Mr Bezos – the world’s second richest man – responded to a tweet from a New York Times journalist outlining links between Mr Musk and China.

It noted that China was Tesla’s second-biggest market in 2021, and that Chinese battery makers are major suppliers for Tesla. China banned Twitter in 2009.

“Interesting question. Did the Chinese government just gain a bit of leverage over the town square?” Mr Bezos wrote.

Mr Musk, the chief executive of electric car maker Tesla and aerospace company SpaceX, clinched a deal to buy Twitter for $US44 billion ($A61 billion) cash early on Tuesday (Australian time). The sale will shift control of the social media platform populated by millions of users and global leaders to the world’s richest person.
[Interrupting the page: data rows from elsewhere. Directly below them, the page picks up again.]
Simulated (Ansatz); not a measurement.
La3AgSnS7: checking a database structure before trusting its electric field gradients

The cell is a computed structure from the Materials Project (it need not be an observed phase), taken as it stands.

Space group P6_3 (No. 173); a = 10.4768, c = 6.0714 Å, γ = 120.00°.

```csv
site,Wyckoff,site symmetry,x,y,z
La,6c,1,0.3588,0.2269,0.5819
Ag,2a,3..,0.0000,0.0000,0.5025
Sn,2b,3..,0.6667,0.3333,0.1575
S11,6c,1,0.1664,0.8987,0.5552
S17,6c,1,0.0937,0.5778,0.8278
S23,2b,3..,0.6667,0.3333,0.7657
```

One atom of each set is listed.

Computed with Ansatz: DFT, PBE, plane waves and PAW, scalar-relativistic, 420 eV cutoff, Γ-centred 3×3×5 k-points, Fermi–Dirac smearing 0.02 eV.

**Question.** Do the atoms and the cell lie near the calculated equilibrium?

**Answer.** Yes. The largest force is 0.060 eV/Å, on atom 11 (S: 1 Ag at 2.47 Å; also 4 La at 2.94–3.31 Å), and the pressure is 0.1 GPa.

It is a seminal moment for the 16-year-old company, which emerged as one of the world’s most influential public squares and now faces a string of challenges.

Mr Musk has criticised Twitter’s moderation, calling himself a free-speech absolutist, said that Twitter’s algorithm for prioritising tweets should be public, and has criticised giving too much power on the service to corporations that advertise.

Political activists expect a Musk regime will mean less moderation and reinstatement of banned individuals, including former US president Donald Trump.

Mr Trump, however, told Fox News on Tuesday that he would not return – preferring his own Truth Social network.

“We’re taking in millions of people and what we’re what we’re finding is that the response on Truth is much better than being on Twitter,” he told Fox.

“Twitter has bots and fake accounts.”

Mr Trump’s potential return was one of the issues raised at an “all-hands meeting” of Twitter staff with chief executive Parag Agrawal and board chair Bret Taylor on Tuesday.

Mr Agrawal, who has been in charge of Twitter for just four months, told employees not to expect big changes before the deal is finalised – expected before the end of 2022.

“Once the deal closes, we don’t know which direction the platform will go,” he said.

Mr Musk has already described user-friendly tweaks to the service, such as an edit button and defeating “spam bots” that send overwhelming amounts of unwanted tweets.

Discussions over the deal accelerated at the weekend after Mr Musk wooed Twitter shareholders with financing details of his offer.

Under pressure, Twitter started negotiating with Mr Musk to buy the company at his proposed $US54.20 per share price.

“Free speech is the bedrock of a functioning democracy, and Twitter is the digital town square where matters vital to the future of humanity are debated,” Mr Musk said in a statement.

Twitter shares rose 5.7 per cent on Monday to close at $US51.70. The deal represents a near 40 per cent premium to the closing price the day before Mr Musk disclosed he had bought a more than 9 per cent stake.

Even so, the offer is well below the $US70 range where Twitter was trading last year.

Mr Musk’s move continues a tradition of billionaires’ buying control of influential media platforms, including Mr Bezos’ 2013 acquisition of the Washington Post.

Twitter said Mr Musk secured $US25.5 billion of debt and margin loan financing and was providing a $US21 billion equity commitment.

Mr Musk, who is worth $US268 billion, according to Forbes, has said he is not primarily concerned with the economics of Twitter, but with having a public platform that is “maximally trusted and broadly inclusive”, which is “extremely important to the future of civilisation”.

However, it is not clear how much time Mr Musk will devote to Twitter or what he will do. He has 84 million followers on his own Twitter account.

The Twitter transaction was approved by the company’s board and is subject to a shareholder vote. No regulatory hurdles were expected, analysts said.

Daniel Ives, an analyst at Wedbush, said the company’s board had its back “against the wall” once Mr Musk detailed his financing package and no other bidders emerged.

Although it is only about a 10th of the size of social media platforms such as Facebook, Twitter has been credited with helping spawn the Arab Spring uprising and accused of playing a role in the January 6, 2021, storming of the US Capitol.

After Twitter banned Mr Trump amid concerns around incitement of violence following the US Capitol attack by his supporters, Mr Musk tweeted: “A lot of people are going to be super unhappy with West Coast high tech as the de facto arbiter of free speech.”

The White House declined to comment on the deal, but said President Joe Biden had long been concerned about the power of social media platforms to spread misinformation.

In Britain, MP Julian Knight, who chairs the country’s digital, culture, media and sport committee, called the deal an “extraordinary development in the world of social media”.